I'm fetching streaming data from an API and then sending the raw data to S3 bucket via Kinesis Firehose. Occasionally, the data size exceeds the limit I can send through firehose, so I get the following error
botocore.exceptions.ClientError: An error occurred (ValidationException) when calling the PutRecord operation: 1 va lidation error detected: Value at 'record.data' failed to satisfy constraint: Member must have length less than or equal to 1024000
What is the best way to work around this so I end up with something resembling the original structure? I was thinking some sore of buffering/chunking or should I just write to file and push directly into S3?

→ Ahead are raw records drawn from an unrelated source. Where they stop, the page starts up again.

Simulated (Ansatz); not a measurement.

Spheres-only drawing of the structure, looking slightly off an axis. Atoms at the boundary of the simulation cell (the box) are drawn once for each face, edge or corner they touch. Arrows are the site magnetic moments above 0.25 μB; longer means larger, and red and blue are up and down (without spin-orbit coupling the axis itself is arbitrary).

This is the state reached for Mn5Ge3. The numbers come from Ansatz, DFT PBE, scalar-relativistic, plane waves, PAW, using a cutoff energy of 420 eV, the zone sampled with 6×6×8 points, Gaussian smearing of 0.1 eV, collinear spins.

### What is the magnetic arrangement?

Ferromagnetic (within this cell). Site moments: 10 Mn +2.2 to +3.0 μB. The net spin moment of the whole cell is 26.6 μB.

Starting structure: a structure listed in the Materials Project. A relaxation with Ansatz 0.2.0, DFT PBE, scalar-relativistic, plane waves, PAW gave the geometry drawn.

I figured it out, found the following statement in the API docs:
Kinesis Data Firehose buffers records before delivering them to the destination. To disambiguate the data blobs at the destination, a common solution is to use delimiters in the data, such as a newline (\n) or some other character unique within the data. This allows the consumer application to parse individual data items when reading the data from the destination.
So I realized I can send json string in chunks of <= 1000 kB and then send the last chunk ending with '\n' to close the buffer to ensure the original complete data structure is intact.
I then implemented the function below that checks the size of the json string and if within the size limits processes the whole data. If not, then send in chunks via put_record_batch().
def send_to_firehose(json_data: str, data_name: str, verbose=False):
if len(json_data) > 1024000:
# send json_data in chunks of 1000000 bytes or less
start = 0
end = 1000000
chunk_batch = list()
while True:
chunk_batch.append({'Data': json_data[start:end]})
start = end
end += 1000000
if end >= len(json_data):
end = len(json_data) + 1
chunk_batch.append({'Data': json_data[start:end] + '\n'})
firehose_batch(
client=AWS_FIREHOSE_CLIENT, data_name=data_name,
records=chunk_batch, verbose=verbose
)
break
else:
record = {'Data': json_data + '\n'}
firehose_put(
client=AWS_FIREHOSE_CLIENT, data_name=data_name,
record=record, verbose=verbose
)